Our glass fox now has a name! Stop in the library to meet Slybrary Fox.
The winning name was submitted by Pat Eakin.
E-books are here!
E-books are here! Click on the tab above (OverDrive E-books) and it will take you to the website, where you can check out the e-books and audiobooks. You will use your current library card number to sign in. Your pin is the last four digits of your library card number.
If your account has a fine, overdue items, or is expired, you will not be able to use the e-book website.
There is a help section to the left of the Overdrive page that will assist you with getting started. If you have any questions, please contact the library (email@example.com or (724) 659-3431).
We hope you use and enjoy the e-books!!
The Foxburg Free Library is now on Facebook. Check us out!
In order to post on our wall, you must be a member of Facebook. It's easy to sign up and it's free. If you have questions, just ask us and we can help!
(In doing a little searching, I've found a few Foxburg Free Library pages. The one we are "officially" using has the orange fox reading a book as the profile picture.)
Library Card Information
We have new library cards available. They come with a key chain tag that you can also use to check out your items. If you wish to exchange your current Foxburg Free Library card for the new card, you must give back your current card and pay $1.00 to off-set the cost. If you can not locate your current library card, you may purchase a new one for $3.00. Your current Foxburg Free Library card will still work, if you don't wish to get the new one. Starting January 1, 2012, you will be required to have your library card with you to check out items!
Fine Free First Fridays
We are offering Fine Free First Fridays. If you have overdue books or movies that you've either forgotten about or just don't want to pay the fine, you can bring them in on the first Friday of each month and we will waive the fine.

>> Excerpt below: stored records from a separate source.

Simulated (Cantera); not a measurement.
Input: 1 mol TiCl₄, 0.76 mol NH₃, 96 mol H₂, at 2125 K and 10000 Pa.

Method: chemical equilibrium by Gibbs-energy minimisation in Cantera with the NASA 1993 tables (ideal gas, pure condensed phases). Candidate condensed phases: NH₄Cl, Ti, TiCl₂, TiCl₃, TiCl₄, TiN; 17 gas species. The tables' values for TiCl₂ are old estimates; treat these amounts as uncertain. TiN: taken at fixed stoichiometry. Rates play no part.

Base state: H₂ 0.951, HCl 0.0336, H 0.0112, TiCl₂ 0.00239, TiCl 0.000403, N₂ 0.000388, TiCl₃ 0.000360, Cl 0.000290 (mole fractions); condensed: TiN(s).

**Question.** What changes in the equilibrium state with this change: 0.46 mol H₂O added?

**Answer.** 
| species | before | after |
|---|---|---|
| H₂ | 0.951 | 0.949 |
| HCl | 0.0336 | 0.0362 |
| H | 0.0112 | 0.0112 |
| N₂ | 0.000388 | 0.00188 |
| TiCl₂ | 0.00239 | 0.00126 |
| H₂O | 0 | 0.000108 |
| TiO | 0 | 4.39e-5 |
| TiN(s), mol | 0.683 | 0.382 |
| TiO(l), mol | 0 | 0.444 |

Also, if you have an existing fine and come in to pay it on the first Friday of the month, we will cut the fine in half. So if you owe the library $5.00, you will pay only $2.50 to get your account back in good standing.
We really hope to see you on the first Friday of the month to get your Foxburg Free Library account fine and overdue free.
The POWER Library is available at Pennsylvania public libraries, school libraries, and the State Library. You can also access the resources of the POWER Library from home by going to your public library's website. To access the resources, you will need to enter the barcode number located on your valid library card.